Entanglement matrix

Because of rolling hashes, an attacker can neither inject, nor withhold any operations from other peer's op streams. Due to cryptographic entanglement, an attacker can not censor streams (i.e. selectively suppress/relay peers). Every stream has cryptographic references to other streams, so either you relay it all intact, or your do not relay it at all. There is no way to alter or censor the op stream in transit.

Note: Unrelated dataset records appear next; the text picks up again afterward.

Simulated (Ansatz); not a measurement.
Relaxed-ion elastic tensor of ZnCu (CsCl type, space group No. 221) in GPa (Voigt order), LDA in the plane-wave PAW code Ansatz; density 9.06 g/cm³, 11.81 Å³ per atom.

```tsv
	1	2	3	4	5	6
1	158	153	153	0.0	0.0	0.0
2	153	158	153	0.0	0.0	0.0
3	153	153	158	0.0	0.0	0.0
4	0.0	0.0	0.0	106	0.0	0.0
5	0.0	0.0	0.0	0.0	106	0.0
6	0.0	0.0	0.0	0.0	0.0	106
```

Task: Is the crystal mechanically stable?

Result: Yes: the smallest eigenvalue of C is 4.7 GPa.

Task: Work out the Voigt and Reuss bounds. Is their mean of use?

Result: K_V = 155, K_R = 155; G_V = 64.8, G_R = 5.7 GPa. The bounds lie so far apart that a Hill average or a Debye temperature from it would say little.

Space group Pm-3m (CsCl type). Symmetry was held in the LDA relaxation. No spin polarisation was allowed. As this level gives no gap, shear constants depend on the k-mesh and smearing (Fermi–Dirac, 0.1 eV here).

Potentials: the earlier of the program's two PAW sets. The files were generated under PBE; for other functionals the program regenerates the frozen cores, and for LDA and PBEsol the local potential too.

Still, there is another group of attacks, most notably the famous double-spending attack, that depend on the attacker's ability to broadcast different versions of reality to different peers, i.e. to lie. Once the attacker sends out contradictory ops, that creates a swarm split-brain as on the picture (I). If the swarm is physically permanently separated, the attacker A can lie to both parts of the network (O, P peers) regarding its own actions. Note that the attacker can not misrepresent or censor other peer's actions, as those are signed and entangled. Once P peers entangle A's lies into their op streams, A can no longer relay P's ops to the O side, because they are entangled to his own P-side lies. Similarly, it can no longer relay O ops to the P side as they get entangled with O-side lies. Essentially, the attacker separates the swarm into two parts and behaves like two different peers from that point on. Both O and P peers see the other side going offline.

O         P            Q------R
 \       /            /       |
  O--A--P--P         Q----A---R--R
 /
O            (I)                  (II)

Suppose, the attacker does not control the bottleneck link, like on picture (II). Then, the split-brain becomes transitory. The lie will be detected as soon as both versions of A's actions are known to all peers. In the general case, that should happen at the RTT timescale. For example, R peers will get the R-side lie first, Q-side lie second. The lie will be seen as a fork of the A's home op log: a certain op will be followed by two distinct versions of the consequent op.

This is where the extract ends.